Beyond the Fire

Australia is currently experiencing its worst bushfire season in living memory. Looking at satellite maps of the continent, it is easy to think that the entire south eastern coast is, or has been on fire in recent months.

Smoke pollutes the air, ranking a number of Australia's cities with the lowest air quality in the world. Many argue that this summer has marked the end of Australia's age of innocence; joyful summer days by the beach replaced with apocalyptic red skies and arid smoke. Gas masks instead of swimming costumes and the wide-spread anxiety that effects everyone, not least the people who have been acutely affected by the crisis.

As a country however, we do have a collectively short memory and even shorter attention span; our appetite for stories of survival and acute trauma are heightened while the flames are raging. But beyond the fire, we leave a lot of people behind and alone to process what had transpired and the rebuild what they have physically lost, and mentally endured.

Ongoing trauma associated with the effects of bushfires is a long-term issue, and one that requires dedicated and thoughtful attention from visual journalists and artists. It has played on my mind a great deal - while covering recent events - just how much we as photographers ask of our subjects to participate and to communicate traumatic experiences and to relive particular details. Hundreds of journalists are drawn to small towns and regional areas across the country, where we prod and poke looking for stories (important as they are), only to be gone again just as quickly looking for the next one.

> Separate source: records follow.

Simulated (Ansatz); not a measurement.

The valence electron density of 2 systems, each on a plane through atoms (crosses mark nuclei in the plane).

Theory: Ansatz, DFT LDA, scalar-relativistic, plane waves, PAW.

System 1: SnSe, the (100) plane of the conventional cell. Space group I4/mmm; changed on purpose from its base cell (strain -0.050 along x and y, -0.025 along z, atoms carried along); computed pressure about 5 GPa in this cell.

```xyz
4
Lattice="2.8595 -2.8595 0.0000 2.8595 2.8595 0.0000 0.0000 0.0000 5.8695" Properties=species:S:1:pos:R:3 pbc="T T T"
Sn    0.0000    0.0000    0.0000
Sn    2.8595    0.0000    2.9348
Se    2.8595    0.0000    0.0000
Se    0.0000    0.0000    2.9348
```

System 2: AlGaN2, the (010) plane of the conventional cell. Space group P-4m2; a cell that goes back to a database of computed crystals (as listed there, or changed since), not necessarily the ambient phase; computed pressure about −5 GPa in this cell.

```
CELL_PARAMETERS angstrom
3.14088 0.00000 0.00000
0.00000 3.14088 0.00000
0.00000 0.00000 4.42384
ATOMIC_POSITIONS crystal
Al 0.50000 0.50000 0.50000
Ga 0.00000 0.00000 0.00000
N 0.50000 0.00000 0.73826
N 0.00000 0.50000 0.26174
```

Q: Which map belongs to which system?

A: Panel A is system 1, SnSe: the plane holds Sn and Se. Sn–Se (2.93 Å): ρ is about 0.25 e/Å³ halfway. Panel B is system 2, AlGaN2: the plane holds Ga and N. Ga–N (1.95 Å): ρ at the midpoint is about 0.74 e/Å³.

I have been fortunate over the past month to have spent a great deal of my time covering the Australian bushfires in the small New South Wales town of Cobargo. Very much an outsider, I have had the privilege in getting to know people individually over many weeks, and it is only with time that one can start to get to the essence of what is required for individuals and communities to rebuild and get back to a semblance of normality with their daily lives. There is so much rebuilding to do, both physically and psychologically.

I believe that long-term visual journalism and art can play an important role in keeping the stories of people dealing with trauma and loss in the forefront of our nation's collective memory. And it comes through engagement and community participation, something that requires time, personal interest and dedication.

Admittedly I have blurred my professional and personal boundaries over the past few months. I have developed friendships with people who I have met and reported on, I have set up crowd-funding campaigns for two families that I have met, and who welcomed me to photograph them in times of acute trauma. I'm unsure whether I have gone beyond my professional ethics as a journalist, but if I have, then I am aware that this professional title is not mine to be defined by. This is very much a personal threshold as much as it is a professional one, where I am confronted by my own presence in these situations and have to determine my own responsibilities and ethics for how to navigate them. To say this has been an important event in my own life is an understatement.

Moving forward, as our attention naturally drifts from the 'story' to others, it is up to us as individuals - as it always is - to decide our next step in how we continue our relationship with those who have been affected. For me, it is about engagement and sustained interest in the lives of friends and people who have moved me with their resilience, determination and humility. It moves beyond journalism and even documentary into the realm of art, where stories are not relayed, but they are given back to the people who own them, and these very people are given the opportunity to express themselves though images, words and video.

The first step is to engage children through photography education and visual literacy, enabling them to look at their own surroundings and to experience it and communicate their perspectives of what has happened. This involves working with the school and wider community in helping students express themselves through photography - a medium they all love.

By working with children, and engaging with the community as a person first and foremost, then as an educator, then as an artist, I believe that photography will do more than tell a story, it will be an integral part of how a community sees itself rebuilding and becoming whole again.

Regardless of whether this application is successful, I will find ways in which to spend time in the Cobargo community, working with them and people in surrounding areas to assist the facilitation of documenting of their own stories beyond the fire.